For centuries haikai poets have used the phonic tools available to them to help cement both sense and sentiment, be it within a given verse, or between the verses of a sequence. It would be strange indeed to suggest that this approach was appropriate solely in the original linguistic and cultural context.

Appearances – the Japanese model

While discussion of linguistic techniques appropriate to English-language haikai has been scant, and heavily skewed by early and often clumsy attempts to re-versify haiku in translation, issues of stanza form have at least been on the agenda … until recent times that is. What shape should a stanza be? Should it have a shape at all? And how long should it be? Measured by what? Dosed and ordered how? And aren’t the proportions, if any, purely visual?

Clearly the starting point for any such enquiry must be the genre from which our interest derives. So let us look first at how the long and short stanzas are set down in Japanese.

A typical stanza is written as a single unbroken column of characters, though in some circumstances it may be typeset as a horizontal line reading left to right. There are no gaps or punctuation marks to indicate the boundaries of a particular phrase or segment. Nor are there additional spaces to separate one word from another.

The Japanese language permits more forms of inflection than are conveyed by the query and exclamation marks common to European systems of writing. Similarly, in the case of haiku and hokku, there is more than one type of cutting word (kireji) each with an associated emotional tone. However, these modes are signalled not by punctuation, but by the inclusion of a word which is considered to be a normal part of speech and which is voiced when a poem is read aloud.

The reader of a haikai stanza in Japanese is therefore presented with an otherwise undifferentiated string of characters, the individuation of words, phrases, metrical beats and rests taking place entirely within the mind. In the case of strict-form haikai, stanzas are composed of a number of metrical feet of five or seven morae – this latter a technical term drawn originally from the prosody of Latin which indicates a standard phonic time unit, and which in this context it is important to distinguish from ‘syllable’.

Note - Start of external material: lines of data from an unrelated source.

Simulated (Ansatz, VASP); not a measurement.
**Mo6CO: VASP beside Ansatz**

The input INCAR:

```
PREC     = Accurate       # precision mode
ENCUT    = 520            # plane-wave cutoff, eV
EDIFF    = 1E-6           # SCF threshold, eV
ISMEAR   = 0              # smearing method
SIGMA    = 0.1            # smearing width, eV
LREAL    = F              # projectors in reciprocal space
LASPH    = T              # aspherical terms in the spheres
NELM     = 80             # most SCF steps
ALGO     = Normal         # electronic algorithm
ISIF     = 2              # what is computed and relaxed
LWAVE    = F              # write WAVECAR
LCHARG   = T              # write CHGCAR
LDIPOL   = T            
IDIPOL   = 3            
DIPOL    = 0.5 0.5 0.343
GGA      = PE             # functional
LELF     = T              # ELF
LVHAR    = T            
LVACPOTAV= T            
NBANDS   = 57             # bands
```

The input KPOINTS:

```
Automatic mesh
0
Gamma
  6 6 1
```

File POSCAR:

Each mora (in Japanese: on or haku) is represented by a single character in the phonetic syllabaries (hiragana, katakana) which, with the exception of a number of free-standing vowels and a nasalised ‘n’ not dissimilar to that found in French, may be equated to an Occidental consonant plus short vowel (onset plus nucleus) and therefore written as such in the Romaji phonetic rendering system.

By way of example, the word (onji), which may also be written phonetically as , and was mistakenly thought to be a core term in Japanese poetics, is composed not of two syllables ‘on’ and ‘ji’ but of three morae: the free-standing ’o’, the nasalised ‘n’ and the onset plus nucleus ‘ji’. Clearly, as is the case here with the element ‘on’, utterances considered as a single syllable in English may comprise more than one mora in Japanese. In other words, when it comes to length, to temporal duration, the English syllable is considerably more variable than is the Japanese mora. The syllable is frequently much longer.

It is not unknown for the sounds, and therefore the characters, which compose a word to straddle a pair of metrical feet, but in almost all cases one word will end, and another begin, at a metrical boundary. However the broader syntax is not necessarily interrupted or modulated by the passage from one metrical foot to another. The transition is therefore qualitatively different to that imparted by the Occidental line ending which always confers some form of semantic colouration.

While instances of over-run (ji-amari) and under-run (ji-tarazu) do occur, the regularly phrased Japanese haikai long verse comprises three metrical feet of 5-7-5 morae, and the short verse two metrical feet of 7-7 morae. These quantities are also found in forms of classical poetry such as choka, waka, and tanka, in scurrilous verse such as senryu and zappai, and in traditional popular song. So engrained are they in the general psyche that they occur frequently in contemporary slogans, epithets and proverbs. In sum, they are profoundly familiar to their audience.

Some modes of emulation

Profoundly familiar. But only within Japan. In fact it is hard to imagine a stanza form more difficult for the early Occidental enthusiast to emulate than a single unbroken column of characters. As noted below, the now almost-universal adoption of the tercet (three-line stanza) as the preferred way of writing the long verse is not of itself proof of suitability. Over the course of the last 100 years or more translators and poets have sought many different solutions, each of which has attracted its supporters and detractors – sentiments which have sometimes been voiced with a vehemence verging on the absurd.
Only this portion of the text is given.